The index tumbled immediately after the opening bell following U.S. government data that showed weak job growth in December and rising unemployment.
Toronto's materials and energy sectors led the way down, shedding 1.3 percent and 1.2 percent respectively, hurt by weaker gold and oil prices as well as worries that slower global growth could dampen demand for resources.
"The U.S. jobs numbers seem to have set everybody in a bad mood first thing this morning and it stuck," said Julie Brough, vice-president at Morgan Meighen & Associates.
"It increased the concerns that the U.S. would fall into a recession, which is causing weakness across the board."
The S&P/TSX composite index .GSPTSE closed down 199.62 points, or 1.43 percent, at 13,778.58, the steepest decline in nearly three weeks. All of the TSX's 10 main groups were lower.

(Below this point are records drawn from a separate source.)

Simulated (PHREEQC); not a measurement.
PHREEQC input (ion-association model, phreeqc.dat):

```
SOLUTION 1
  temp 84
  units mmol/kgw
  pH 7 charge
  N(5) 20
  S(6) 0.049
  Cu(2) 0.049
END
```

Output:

The financials sector was also pressured by the economic jitters, falling 1.2 percent. Canadian Imperial Bank of Commerce (CM.TO) was down C$2.05, or 2.9 percent, at C$68.00, and Bank of Montreal (BMO.TO) declined 77 Canadian cents, or 1.4 percent, to C$55.27.
The consumer discretionary sector was off 1.8 percent and the industrials group lost 0.8 percent.
The index was down 0.3 percent for the week, which was shortened by the New Year holiday. But index has closed higher for four out of six sessions, helped in part by record high prices for gold and oil over the last two days.